A State Supreme Court justice will hear arguments next week on the future of Pinnacle Charter School after refusing Wednesday to issue a temporary restraining order that would have allowed the school to remain open.
Lawyers for Pinnacle submitted documents to Justice John A. Michalek requesting the order Wednesday morning in hope that the East Side grade school, with 554 students and 75 employees, could begin classes next week.
Michalek declined to rule on the school’s request. Instead, the judge scheduled a hearing for 2 p.m. Tuesday.
Classes at the charter school have been scheduled to begin the next day.
Still, supporters of the beleaguered Ash Street school have vowed to continue pressing toward the goal of having its charter restored for the upcoming school year.
“We will not give up our fight to keep Pinnacle open,” said Broderick Cason, chairman of the charter school’s board of trustees.
“We will keep our eyes on the moral imperative upon which this school was founded. We will exhaust every option in our attempt to make sure our students are able to start their new school year on Sept. 4.”
Meanwhile, members of Pinnacle’s board met Wednesday afternoon with representatives from the state Education Department.
This week, teachers and staff have conducted orientation for the upcoming school year, despite the possibility the school may not open.
The battle over Pinnacle’s future began in March 2012 when the state Board of Regents decided not to renew the school’s charter for the 2012-13 school year due to a downturn in scores on state-mandated proficiency tests.

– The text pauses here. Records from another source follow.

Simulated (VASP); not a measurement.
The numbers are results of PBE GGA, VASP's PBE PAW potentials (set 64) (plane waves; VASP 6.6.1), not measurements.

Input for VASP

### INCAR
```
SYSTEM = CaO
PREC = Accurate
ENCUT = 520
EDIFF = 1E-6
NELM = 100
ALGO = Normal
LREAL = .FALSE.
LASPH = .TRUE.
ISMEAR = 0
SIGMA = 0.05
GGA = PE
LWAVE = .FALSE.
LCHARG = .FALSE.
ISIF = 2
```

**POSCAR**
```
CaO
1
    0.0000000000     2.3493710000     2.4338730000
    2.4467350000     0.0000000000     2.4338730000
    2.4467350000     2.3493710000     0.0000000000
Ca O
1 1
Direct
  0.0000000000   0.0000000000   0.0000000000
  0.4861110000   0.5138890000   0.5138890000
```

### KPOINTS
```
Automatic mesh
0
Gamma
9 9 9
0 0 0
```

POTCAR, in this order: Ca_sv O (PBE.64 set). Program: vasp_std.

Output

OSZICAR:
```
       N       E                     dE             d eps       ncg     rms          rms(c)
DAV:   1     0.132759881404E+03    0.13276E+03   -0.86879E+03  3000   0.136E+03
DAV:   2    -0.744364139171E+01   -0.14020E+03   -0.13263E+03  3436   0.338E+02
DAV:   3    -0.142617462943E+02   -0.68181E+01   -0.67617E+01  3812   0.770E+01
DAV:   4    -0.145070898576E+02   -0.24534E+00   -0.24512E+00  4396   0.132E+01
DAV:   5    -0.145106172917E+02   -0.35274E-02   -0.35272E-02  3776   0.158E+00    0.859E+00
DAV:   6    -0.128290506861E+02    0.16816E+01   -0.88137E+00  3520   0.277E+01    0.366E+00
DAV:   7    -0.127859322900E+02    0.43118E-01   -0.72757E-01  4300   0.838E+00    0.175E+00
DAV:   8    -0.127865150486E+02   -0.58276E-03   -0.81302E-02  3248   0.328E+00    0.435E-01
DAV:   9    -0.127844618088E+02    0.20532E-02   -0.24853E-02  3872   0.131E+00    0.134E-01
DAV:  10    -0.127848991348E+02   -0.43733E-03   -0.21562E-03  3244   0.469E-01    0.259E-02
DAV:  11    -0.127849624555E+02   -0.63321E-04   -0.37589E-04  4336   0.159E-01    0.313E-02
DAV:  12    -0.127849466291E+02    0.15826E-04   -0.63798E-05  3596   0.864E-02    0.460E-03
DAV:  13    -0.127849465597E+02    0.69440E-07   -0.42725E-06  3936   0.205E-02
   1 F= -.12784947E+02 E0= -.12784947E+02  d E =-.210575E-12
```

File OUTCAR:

A court injunction in June 2012 kept Pinnacle open for 2012-13, but two court decisions this summer upheld the Regents’ decision.
The planned closing of Pinnacle comes at a time when the Buffalo Public Schools are dealing with 2,200 students who already requested transfers from failing schools for the 2013-14 academic year.
The district said that it can accommodate about 300 of those requests, which means that the remaining families may see their children still stuck in schools that the state considers substandard.
Parents at Pinnacle who have been requesting transfers to schools in the district fear that their children may face a similar fate.